Friday, June 13, 2008

The Future of Programming: Chinese Characters

Last year, I wrote some wordy blog entries on this subject, see Programming in Unicode, part 1 and part 2. Here's a brief rehash of them...

Deep down in their hearts, programmers want to read and write terse code. Hence, along came Perl, Python, Ruby, and for the JVM, Groovy. Lisp macros are enjoying a renaissance. But programmers still want code to be clear, so many reject regexes and the J language as being so terse they're unreadable. All these languages rely on ASCII. The tersity of these languages comes from maximizing the use of grammar, the different ways tokens can be combined. The same 100 or so tokens are used.

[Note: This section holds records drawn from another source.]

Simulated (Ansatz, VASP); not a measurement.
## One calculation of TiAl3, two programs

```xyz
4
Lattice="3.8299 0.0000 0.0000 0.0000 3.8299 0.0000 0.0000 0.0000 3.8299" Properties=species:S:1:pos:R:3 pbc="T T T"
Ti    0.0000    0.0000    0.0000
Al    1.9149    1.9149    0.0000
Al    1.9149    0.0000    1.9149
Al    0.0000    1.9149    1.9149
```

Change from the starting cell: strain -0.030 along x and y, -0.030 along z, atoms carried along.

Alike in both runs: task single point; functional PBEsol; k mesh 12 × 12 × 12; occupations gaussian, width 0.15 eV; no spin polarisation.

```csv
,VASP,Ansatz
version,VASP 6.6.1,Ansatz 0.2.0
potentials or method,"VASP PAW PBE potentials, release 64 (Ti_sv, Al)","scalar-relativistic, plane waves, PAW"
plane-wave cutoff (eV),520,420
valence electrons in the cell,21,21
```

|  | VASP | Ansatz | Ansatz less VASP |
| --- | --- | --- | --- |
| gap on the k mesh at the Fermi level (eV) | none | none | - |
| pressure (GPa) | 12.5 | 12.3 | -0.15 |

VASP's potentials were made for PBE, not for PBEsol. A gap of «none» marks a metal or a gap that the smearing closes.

Many people can type those 100 tokens faster than they can write them, but can write thousands more they can't type. If there were more tokens available for programming, we could make our code terser by using a greater vocabulary. The greater the range of tokens a language has, the terser its code can be written. APL tried it many years ago but didn't become popular, perhaps because programmers didn't want to learn the unfamiliar tokens and how to enter them. But Unicode has since arrived and is used almost everywhere, including on Java, Windows, and Linux, so programmers already know some of it.

With over 100,000 tokens, Unicode consists of alphabetic letters, CJK (unified Chinese, Japanese, and Korean) characters, digits, symbols, punctuation, and other stuff. Many programming languages already allow all Unicode characters in string contents and comments, which programmers in non-Latin-alphabet countries (e.g. Greece, Russia, China, Japan) often use. Very few programming languages allow Unicode symbols and punctuation in the code: perhaps language designers don't want to allow anything resembling C++ operator overloading.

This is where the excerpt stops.